A gift includes, for example, any Christmas or birthday gifts from one spouse to another during the marriage (even if purchased with community funds). If a gift or inheritance goes to both spouses (e.g., wedding gifts), then each spouse has an undivided fifty percent interest in that one piece of separate property.

Separate property can change forms without changing its character as property (this is often referred to as a “mutation”). For example, if a wife has $5,000 in cash which is her separate property and uses that $5,000 cash alone to purchase outright a $5,000 boat, then the boat would likewise be her separate property.

A court has no authority to take a spouse’s separate property from him or her at the time of divorce.

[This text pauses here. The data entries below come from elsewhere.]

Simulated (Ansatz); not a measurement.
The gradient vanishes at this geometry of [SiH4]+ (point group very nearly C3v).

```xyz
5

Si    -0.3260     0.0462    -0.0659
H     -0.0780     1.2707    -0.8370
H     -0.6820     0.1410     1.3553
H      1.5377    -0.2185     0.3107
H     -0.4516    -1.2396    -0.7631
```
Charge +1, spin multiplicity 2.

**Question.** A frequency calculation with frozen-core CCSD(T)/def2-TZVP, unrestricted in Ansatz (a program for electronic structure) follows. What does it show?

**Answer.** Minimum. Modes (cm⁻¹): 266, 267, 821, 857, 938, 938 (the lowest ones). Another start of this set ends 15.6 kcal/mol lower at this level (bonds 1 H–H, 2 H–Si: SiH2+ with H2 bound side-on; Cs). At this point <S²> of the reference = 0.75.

CAUTION: Any property owned by either spouse at the time of divorce is, by law, presumed to be “community property” unless otherwise proved to be separate property (see discussion of “community property presumption” below); therefore, a spouse must (1) specifically plead and (2) prove by clear and convincing evidence each item of real or personal property claimed to be his separate property.

Community Property

“Community property” is any property acquired by either or both spouses during marriage by other than gift or inheritance. This includes virtually everything purchased during the marriage. It is important to remember that a marriage legally endures even after your separation (whether before or after the divorce petition has been filed) so any property obtained after separation will be characterized as community property. This is true even if the property is not physically received until after the marriage ends.

For example, if the day before the divorce is granted a wife contracts to purchase a new home (with the closing set off for one month later), or husband enters into a partnership agreement, this will be characterized as community property.

All property which exists in whole or in part in the name of either spouse at the time of the divorce is presumed by law to be community property. This is referred to as the “community property presumption”. Therefore, if you have any separate property, or if you are in the possession of property which does not belong to either you or your spouse, you must point this out to your attorney.

In Texas, earnings from separate property are community property. For example, if the husband has $5,000 in the bank account at the date of marriage, the $5,000 remains his separate property, but all interest earned on the $5,000 becomes community property.

Unlike separate property, a court has the authority to divide community property in any manner that it deems to be “just and right” (as discussed in more detail below). Texas is not a “50/50” state. The court will apply many factors, such as age, education, earning potential, and fault in the marriage, to determine how the community property will be divided. Thus, it is always best if both parties can reach an agreement regarding the division of the property.

Mixed Title to Property

Title to property can be both separate property and community property in character. For example, suppose a car is bought during marriage for a total of $10,000 in cash; $6,000 of that was from husband’s separate property account which he had prior to marriage, while $4,000 of it was from a bank account established during the marriage and contained the community property earnings of the parties. In such event, title to the automobile would be sixty percent husband’s separate property and forty percent community property.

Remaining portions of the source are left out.